There is a credible bull case for the likes of
@Kalshi and
@Polymarket disrupting the sports betting space (although maybe it is only a transient advantage), but the bear case is reinforced by too many of their public facing outlets seeming deeply/deliberately oblivious to the nature of a business where the (vast) majority have a losing experience. Prediction markets are (somewhat) novel in a US market sense, but are not something particularly new in a product sense.
Whatever a gaming product looks like from the outside, or how it is promoted/hyped, I haven't worked in, or interacted with, a successful company in the gaming space that wasn't full of deeply serious people on the inside.
The big companies now have decades of institutional understanding of how to provide a sports betting/casino/poker product. They understand bonuses, player retention/reactivation and have extensive tried and tested playbooks for user acquisition in both new and mature markets. They have multiple product lines and are increasingly effective at optimising the player journey to maximise revenue (which they then can reinvest in UA and brand to squeeze out competitors).

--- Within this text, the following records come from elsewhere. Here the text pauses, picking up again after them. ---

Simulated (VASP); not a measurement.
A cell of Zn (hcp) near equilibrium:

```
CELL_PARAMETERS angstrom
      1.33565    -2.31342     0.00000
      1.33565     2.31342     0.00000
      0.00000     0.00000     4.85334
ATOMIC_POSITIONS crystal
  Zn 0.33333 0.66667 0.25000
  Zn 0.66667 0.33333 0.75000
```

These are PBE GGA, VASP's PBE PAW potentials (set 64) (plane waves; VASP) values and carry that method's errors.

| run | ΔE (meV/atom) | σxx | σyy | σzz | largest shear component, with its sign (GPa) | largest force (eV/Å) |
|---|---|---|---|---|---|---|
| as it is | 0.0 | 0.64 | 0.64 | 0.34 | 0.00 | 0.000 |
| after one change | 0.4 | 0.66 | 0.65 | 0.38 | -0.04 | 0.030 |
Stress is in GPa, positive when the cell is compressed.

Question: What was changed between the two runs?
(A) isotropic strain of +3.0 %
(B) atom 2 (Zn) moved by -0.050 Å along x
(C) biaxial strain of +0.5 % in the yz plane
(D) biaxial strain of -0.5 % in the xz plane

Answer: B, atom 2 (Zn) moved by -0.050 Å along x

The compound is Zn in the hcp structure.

From the more mature markets they've learned how to navigate responsible gaming and associated regulatory issues. I doubt many of them like the RG restrictions, but they were smart enough to see that the end stage of a free for all, and the negative publicity/enemies that generates, was doom.
When I think back to the PokerStars org chart (of over a decade ago now) I can see what it really was - an astonishingly optimised structure for entering, establishing and eventually dominating markets. It took a long time, some astonishingly bold, and arguably lucky, decisions from some very serious people to reach that point.
Does this mean they can't be disrupted? Of course not, and the prediction markets have certainly found a regulatory/competitive opportunity to exploit. The established gaming companies (especially in the US) are far from perfect and there are lots of areas where you could outcompete them. But none of that starts from pretending you have some novel customer experience. In the UK we've had
@Betfair for decades. It's now a bit of a wasteland of liquidity, generally populated by people you generally never want to be on the other side of a bet/trade from. This is somewhat the story of any gaming vertical. The best poker players don't really want to be sitting at a table with the other best players.
@Kalshi and
@Polymarket aren't
@Betfair of course. You can make 'predictions' on all sorts of things, but therein lies the paradox. The more opportunity you allow unsophisticated customers to lose their money on niche or comedic markets, the quicker they are going to incinerate their resources and end up churning to a competitor with a prominent sign up offer.
At that point you are in a competition with entities with significant resources. There were hundreds of people working on the demand side at Stars across nearly every territory. The budget I oversaw, for player conversion alone, was nine figures. That was just a part of the overall marketing budget, and it was for a company with essentially a single product line at the time.
Every time I see a hype boi tweet from one of the accounts promoting these companies (and recently it has even been employees!) I'm left wondering whether this is smart UGC adjacent marketing hoovering up the sort of customers who respond to it, or whether it is a sign of an unserious company. The former is a pretty interesting strategy (at least for those of us close to this space) - a sort of less grey take on the Rainbet/Stake approach. If it is the latter then it’s much harder to argue the bull case.